Whether your friends are progressive, conservative, or anywhere in between, I bet they hate “the media.”
In the last week alone, I’ve had lefty friends blame “the media” for ignoring protests at a pipeline in North Dakota, right-wing friends blame “the media” for ignoring the emails that WikiLeaks obtained from the Russian despotic regime, and everyone blame “the media” for supposedly giving Donald Trump too much press — as if the spectacle of a white supremacist, serial liar, birther, know-nothing, sexual assaulter and tax dodger who has a shot at leading the free world is not, somehow, the central story of our times.

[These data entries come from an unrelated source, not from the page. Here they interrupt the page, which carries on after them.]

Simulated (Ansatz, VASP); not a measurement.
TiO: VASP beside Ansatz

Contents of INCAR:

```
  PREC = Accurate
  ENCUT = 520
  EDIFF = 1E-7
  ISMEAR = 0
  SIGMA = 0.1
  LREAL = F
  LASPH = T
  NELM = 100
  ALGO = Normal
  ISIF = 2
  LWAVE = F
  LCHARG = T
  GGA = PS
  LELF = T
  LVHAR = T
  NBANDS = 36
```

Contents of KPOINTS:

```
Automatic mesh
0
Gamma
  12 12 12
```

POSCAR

And then there’s Israel. For right-wing pro-Israel folks, The New York Times is practically an agent of Hamas; for lefties, it spouts Zionist propaganda. CNN either shows too many bombs dropping on Gaza, or not enough of the daily grind of occupation. Thank heavens for more objective sources, like Electronic Intifada, World Net Daily and email alerts from ideologues.
This needs to stop. It’s lazy, it’s false, it degrades our public discourse and it is seriously eroding our democracy. And if that weren’t enough, its anti-elitist bias contributes to anti-Semitism.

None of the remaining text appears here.